Original Declaration (by Richard Dubois)

Here are my notes on discussions I had with Berrie, Benoit and David (Chamont) this week at LLR (there are at least 3 David's here in France on GLAST) on the topic of how CalRecon needs to evolve to meet our future needs. These are notably set by our desires for iterative reconstruction and multiple energy correction algorithms.

First off, CalRecon performs two standalone (at least for now) operations:

  • Convert raw data from ADC etc to engineering units - a revised version should use the proposed CalResponseSvc.
  • Do clustering - at the moment just the one cluster, but in future more (note that Tracy has checked in the updated Fuzzy cluster tool and his simple cluster tool for further examination). I don't think there is yet any dependence envisaged of clustering on outside information from the TKR.

These need only be done once per event.

Here are steps which could be iterated and/or use TKR information as input:

  • Various energy correction schemes (we have 3 so far; last layer (LL), profile fitting and CalValsTool)
  • We might want some overall CAL event summary

This is not so different from what we have now (in which we do two iterations with TKR - in the current recon, TKR wants an energy estimate and barycenter from the CAL; CAL wants an angle (and maybe vertex position) from TKR. So we run CAL without TKR first; TKR uses the cluster; then CAL is called again with available tracks; TKR is called again with (presumably) better energy information), in fact, so what's the problem ?

  • The output from the first iteration is completely overwritten by the second. There is no record of how we got to the 2nd.
  • Each energy correction scheme is allocated one number (the energy) in the cluster class. That's it. Nothing for quality, applicability nor personalized info about the result.
  • While not necessary, it might be nice to allow more than one cluster algorithm to run and have data structures that allow parallel trees.
  • We should be making use of relational tables to give us more bookkeeping on how high level constructs are composed. For example, it would be nice to be able to find out which MC hits ended up in which clusters. And so on. These are powerful tools for understanding the performance of algorithms. See what Tracy has added in the TKR for examples.

I believe that GCRCalib does not actually belong in Recon explicitly. There should be a Gaudi algorithm (needs access to the propagator) to select events and create a specialty output file that then can be processed separately (as we do in calibGenCal for other calibrations). Since the output of GCRcalib is the gain factors for the lower-gain readouts, Recon just makes use of them.

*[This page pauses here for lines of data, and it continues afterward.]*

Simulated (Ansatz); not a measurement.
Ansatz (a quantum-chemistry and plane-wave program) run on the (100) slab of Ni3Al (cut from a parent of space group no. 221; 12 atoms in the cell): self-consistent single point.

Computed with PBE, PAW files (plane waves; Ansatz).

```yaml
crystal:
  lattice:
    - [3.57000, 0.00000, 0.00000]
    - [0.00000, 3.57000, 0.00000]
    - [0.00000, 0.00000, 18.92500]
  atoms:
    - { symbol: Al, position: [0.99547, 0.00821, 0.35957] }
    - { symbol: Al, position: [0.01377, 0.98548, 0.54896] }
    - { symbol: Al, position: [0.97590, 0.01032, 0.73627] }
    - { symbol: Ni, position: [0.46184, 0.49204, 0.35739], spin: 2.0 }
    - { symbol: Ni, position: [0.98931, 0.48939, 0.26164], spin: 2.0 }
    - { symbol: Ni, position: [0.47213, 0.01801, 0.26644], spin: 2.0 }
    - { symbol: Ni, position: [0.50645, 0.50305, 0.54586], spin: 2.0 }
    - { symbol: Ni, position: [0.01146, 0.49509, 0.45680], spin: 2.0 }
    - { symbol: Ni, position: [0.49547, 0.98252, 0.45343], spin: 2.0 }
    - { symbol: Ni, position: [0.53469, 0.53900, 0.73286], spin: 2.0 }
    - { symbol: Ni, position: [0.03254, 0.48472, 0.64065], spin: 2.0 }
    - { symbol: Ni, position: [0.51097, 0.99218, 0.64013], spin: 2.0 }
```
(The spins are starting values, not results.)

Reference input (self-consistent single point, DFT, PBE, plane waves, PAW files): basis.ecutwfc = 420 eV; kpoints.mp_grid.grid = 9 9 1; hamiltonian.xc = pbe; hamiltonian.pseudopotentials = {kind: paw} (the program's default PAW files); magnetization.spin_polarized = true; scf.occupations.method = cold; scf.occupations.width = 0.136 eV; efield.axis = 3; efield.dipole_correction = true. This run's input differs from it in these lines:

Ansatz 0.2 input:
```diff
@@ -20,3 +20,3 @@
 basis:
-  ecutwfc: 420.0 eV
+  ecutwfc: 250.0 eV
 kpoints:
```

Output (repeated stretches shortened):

We may well want CalRecon to accept "suggestions" on what the event might be. For example, on the ground we may be pretty sure we have a muon source. But we may also want to allow CalRecon to perform parallel event interpretations. One would not use LL corrections for muons or heavy ions, for example. So perhaps CalRecon could always do three (so far) interpretations - as gamma, muon or heavy ion. And have the data structures to accommodate. Then we could allow CalRecon to be directed to a particular interpretation or not (further allowing the idea of an event shape preprocessor, or of an event summary step which could call Cal/TkrRecon one last time with the final interpretation of the event.

Richard Dubois.
16 June 2004.

Use Cases

Gamma Event

Background rejection

Ground PI 0

General Requirements

Job options

We want the job options file to be as simple and short as possible, especially when using default values.

Flexibility

We want the user be able to implement his own clustering or correction algorithms, and plug them in a Gleam job.

Recon coherence

We want all the recon packages to follow a common policy.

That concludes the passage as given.